Tuesday, April 19, 2022

Democrats’ flawed hate affair with corporate profits and stock buybacks

By Catherine Rampell. Excerpts:

"Democrats insist, however, that there is a non-wasteful alternative use of companies’ mounting profits: investment! In a House hearing on Wednesday, lawmakers berated oil executives for (you guessed it) too-high profits and too many buybacks. Democrats complained these companies should funnel their cash into expanding output.

This makes about as little sense as when Republicans promised “capital deepening” in 2017.

The issue is not whether oil executives deserve sympathy. (They don’t.) It’s that — as in 2017 — it is hard to convince companies to undertake risky investments they don’t think will be profitable.

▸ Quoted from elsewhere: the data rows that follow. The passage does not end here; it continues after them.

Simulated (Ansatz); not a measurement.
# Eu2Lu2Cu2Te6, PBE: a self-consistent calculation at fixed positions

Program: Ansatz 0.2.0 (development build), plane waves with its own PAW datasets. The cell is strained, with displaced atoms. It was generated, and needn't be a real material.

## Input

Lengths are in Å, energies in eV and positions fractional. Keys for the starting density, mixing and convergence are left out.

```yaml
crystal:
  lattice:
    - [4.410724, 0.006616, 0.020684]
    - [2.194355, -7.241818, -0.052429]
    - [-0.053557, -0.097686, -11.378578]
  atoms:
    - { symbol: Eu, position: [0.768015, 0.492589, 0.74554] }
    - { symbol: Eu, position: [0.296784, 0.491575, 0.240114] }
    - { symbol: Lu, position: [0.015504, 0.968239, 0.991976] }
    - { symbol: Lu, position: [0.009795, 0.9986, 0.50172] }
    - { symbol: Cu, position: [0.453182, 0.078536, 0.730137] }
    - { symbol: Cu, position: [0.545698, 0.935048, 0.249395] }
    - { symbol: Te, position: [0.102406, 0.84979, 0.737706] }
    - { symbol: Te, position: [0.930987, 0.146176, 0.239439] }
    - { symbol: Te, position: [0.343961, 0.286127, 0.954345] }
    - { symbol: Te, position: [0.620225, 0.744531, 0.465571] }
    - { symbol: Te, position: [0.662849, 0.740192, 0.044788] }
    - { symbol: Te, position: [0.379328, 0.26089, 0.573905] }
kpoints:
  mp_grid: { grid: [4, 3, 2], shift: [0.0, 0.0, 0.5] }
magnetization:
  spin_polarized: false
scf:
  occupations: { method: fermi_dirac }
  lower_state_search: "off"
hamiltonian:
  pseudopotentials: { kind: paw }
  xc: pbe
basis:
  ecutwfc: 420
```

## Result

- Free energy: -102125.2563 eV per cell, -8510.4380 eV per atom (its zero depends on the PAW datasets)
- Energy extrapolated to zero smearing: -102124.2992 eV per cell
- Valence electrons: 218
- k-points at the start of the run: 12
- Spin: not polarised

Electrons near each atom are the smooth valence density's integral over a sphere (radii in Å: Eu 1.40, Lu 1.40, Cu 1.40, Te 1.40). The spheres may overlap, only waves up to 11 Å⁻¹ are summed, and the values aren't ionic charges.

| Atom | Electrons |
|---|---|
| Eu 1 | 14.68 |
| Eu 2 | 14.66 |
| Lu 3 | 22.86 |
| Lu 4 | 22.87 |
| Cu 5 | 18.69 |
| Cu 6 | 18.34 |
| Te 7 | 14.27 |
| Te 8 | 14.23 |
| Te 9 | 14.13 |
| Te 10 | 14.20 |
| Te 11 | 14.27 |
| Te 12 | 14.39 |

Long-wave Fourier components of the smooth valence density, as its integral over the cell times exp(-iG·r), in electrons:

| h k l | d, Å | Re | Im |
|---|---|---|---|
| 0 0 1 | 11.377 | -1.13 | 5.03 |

As I have written before, there are real hurdles to investment in fossil fuels (unrelated to President Biden’s climate agenda). The number of rigs in operation has been rising, but there still aren’t enough. It will take months to get more into position and ultimately pumping oil. By then, prices may have collapsed, which would lead these investments to become unprofitable.

This is precisely what happened in several bust cycles — including in 2020, when prices briefly went negative. And it’s why investors are pressuring firms to be cautious about their pace of expansion today.

Yelling at companies to stop their buybacks won’t cause them to increase investment or oil output. In fact, some policy measures Democrats are considering, ostensibly to discourage firms from returning so much cash to shareholders, would do the opposite.

Progressives have been threatening to impose a tax on “excess profits.” They’ve proposed a “windfall profits tax” that actually functions as an excise tax. It would take half the difference between the price of a barrel of Brent crude today, and the average inflation-adjusted price from 2015 to 2019. With prices hovering around $100 per barrel, this would effectively add about $17 to the cost of each barrel for oil producers.

This sort of thing makes risky investments look even less attractive, and could cause producers to reduce oil output. That’s what happened the last time Congress enacted a similarly structured “windfall profits tax.” It is also the opposite of what’s needed to bring prices down today.

White House officials sometimes appear to understand that energy producers seek greater certainty that they won’t lose their shirts again in a few months if they invest in expanding production. Sometimes, though, the administration joins the populist chorus bashing greedy firms for “profiteering,” buybacks or the like. If they actually want sky-high gas prices to come down, they would do well to stop encouraging the confused populists."